3/15/2012

Hemingway

I started reading "A Moveable Feast" by Ernest Hemingway this last weekend and I just finished it today. It's the first book by Hemingway that I've read and I've always wanted to read something by him, I had the feeling I was going to like him.

And I completely fell in love with it. "A Moveable Feast" is just so true, so intense, there were moments when I had to stop reading because of the beauty of it, because it was so natural it made me dizzy. And I don't have the right to give an opinion on such a great work of literature. For those who haven't read it "A Moveable Feast" is an account of the days when Hemingway lived in Paris, at least of some of the days, of the people he knew and of the things he did. But in some way is much more than that, it gives you an insight of how Hemingway thought, of how he lived. Reading it made me want to go back in time and get to Paris just to meet him, to live what he was living, or just to live his way nowadays. I really would like to live this way someday, maybe one day I get tired of my scientific career and decide just to start writing professionally, although I think I'm not good enough to do so, but anyways, it would be nice to write all day in cafés or wherever, save money only for trips and don't care about what you're wearing or what you're eating because that's not what it is important in live.

I have taken a lot of time to read it, but I still think I might have missed something and the end of it left me so shocked that I decided to read it all over again (it will be the first time I reread a book just after reading it).

I leave you a small extract that can be found in several chapters of my edition of the book.

From: The Pilot Fish and the Rich from A Moveable Feast by Ernest Hemingway

Nobody climbs on skis now and almost everybody breaks their legs but maybe it is easier in the end to break your legs than to break your heart although they say that everything breaks now and that sometimes, afterwards, many are stronger at the broken places. I do not know about that now but this is how Paris was in the early days when we were very poor and very happy. 

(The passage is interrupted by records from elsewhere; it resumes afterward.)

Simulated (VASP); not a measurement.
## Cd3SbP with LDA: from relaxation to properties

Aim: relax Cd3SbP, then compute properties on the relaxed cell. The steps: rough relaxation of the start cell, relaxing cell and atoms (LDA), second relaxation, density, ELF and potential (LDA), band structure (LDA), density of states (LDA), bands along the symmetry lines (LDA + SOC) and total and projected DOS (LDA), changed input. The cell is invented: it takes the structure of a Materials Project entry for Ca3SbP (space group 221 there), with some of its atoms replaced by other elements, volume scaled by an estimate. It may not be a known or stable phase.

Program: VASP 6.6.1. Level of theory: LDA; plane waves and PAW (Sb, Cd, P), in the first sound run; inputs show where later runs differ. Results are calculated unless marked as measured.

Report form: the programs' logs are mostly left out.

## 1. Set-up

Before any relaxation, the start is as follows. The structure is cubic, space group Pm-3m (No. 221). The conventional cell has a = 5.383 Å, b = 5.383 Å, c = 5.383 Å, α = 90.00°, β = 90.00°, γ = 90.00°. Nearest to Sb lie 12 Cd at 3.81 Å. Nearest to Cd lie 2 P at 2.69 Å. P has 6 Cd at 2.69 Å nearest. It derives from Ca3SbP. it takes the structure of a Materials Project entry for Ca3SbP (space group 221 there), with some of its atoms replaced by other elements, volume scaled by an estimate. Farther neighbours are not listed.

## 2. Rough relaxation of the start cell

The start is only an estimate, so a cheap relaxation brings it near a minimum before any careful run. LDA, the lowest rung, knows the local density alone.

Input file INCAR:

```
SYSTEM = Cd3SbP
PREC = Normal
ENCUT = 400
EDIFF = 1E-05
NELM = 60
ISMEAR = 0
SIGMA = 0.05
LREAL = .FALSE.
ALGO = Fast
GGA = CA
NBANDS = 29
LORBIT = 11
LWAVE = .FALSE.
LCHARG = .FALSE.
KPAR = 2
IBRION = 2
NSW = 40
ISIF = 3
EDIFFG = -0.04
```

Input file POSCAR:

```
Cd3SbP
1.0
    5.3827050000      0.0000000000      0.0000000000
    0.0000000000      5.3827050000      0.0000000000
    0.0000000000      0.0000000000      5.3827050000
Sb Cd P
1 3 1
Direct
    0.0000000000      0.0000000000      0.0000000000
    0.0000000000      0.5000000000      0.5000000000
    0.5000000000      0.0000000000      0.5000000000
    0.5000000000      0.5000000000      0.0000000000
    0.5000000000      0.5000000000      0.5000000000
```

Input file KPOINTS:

And I feel the need to put another fragment, which is similar to this one, from another chapter.

From: Nada y Pues Nada from A Moveable Feast by Ernest Hemingway

No one can ever say they will not break a leg now under certain conditions. Breaking a heart is different. Some people say there is no such thing. Certainly you can not break it if you do not have it and many things unite to take it away from those who started with it. Perhaps there is nothing there. Nada. You can take this or not. And it can be true or not. There are philosophers that explain it very well.


Moreover on my edition there are other fragments that never made it to the original book, and they are strikingly beautiful, so sincere and powerful that it's a shame they didn't get into the book.